[Mathgod]

Quote:

Originally Posted by psyang

This problem was part of an IMO (International Math Olympiad) problem. It requires a bit more math than some of the others I've posted, but I hope you try it as it has a neat idea behind it.

Define a function f over all positive integers as:

f(1) = 1
f(3) = 3
f(2n) = f(n)
f(4n+1) = 2f(2n+1) - f(n)
f(4n+3) = 3f(2n+1) - 2f(n)

Under which conditions does f(n) = n?

Spoiler!

Click for solution attempt:

Spoiler!

Tried replacing f(x) with x in the final 2 lines. The first one evaluates to n=1, so x=5 which implies n=5 as one of the solutions.

The 2nd one appears to be generally true.

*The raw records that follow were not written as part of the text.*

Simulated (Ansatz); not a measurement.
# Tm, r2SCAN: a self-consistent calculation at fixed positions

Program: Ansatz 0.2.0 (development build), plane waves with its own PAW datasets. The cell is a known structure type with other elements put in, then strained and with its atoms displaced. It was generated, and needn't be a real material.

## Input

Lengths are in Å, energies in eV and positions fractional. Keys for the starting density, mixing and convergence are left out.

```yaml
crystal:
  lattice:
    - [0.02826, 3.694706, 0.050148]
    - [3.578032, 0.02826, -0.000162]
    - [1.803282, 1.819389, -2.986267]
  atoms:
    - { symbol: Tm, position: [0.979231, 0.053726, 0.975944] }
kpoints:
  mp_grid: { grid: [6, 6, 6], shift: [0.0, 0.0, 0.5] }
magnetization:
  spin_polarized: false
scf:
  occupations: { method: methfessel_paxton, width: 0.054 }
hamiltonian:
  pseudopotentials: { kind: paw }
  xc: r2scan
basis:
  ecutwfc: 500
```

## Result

So my guess for the solution is n=1, n=5, and n ≡ 3 mod 4

Edit: just realized the 2nd last line is generally true for powers of 2. So include all numbers that are 1 larger than powers of 2 in the solution.

n=1, n = 2^p + 1 for all integer p, and n ≡ 3 mod 4

Edit: that's probably wrong too because n=11 doesnt work in the final equation. Weird behaving function to say the least! Am I kind of on the right track at least?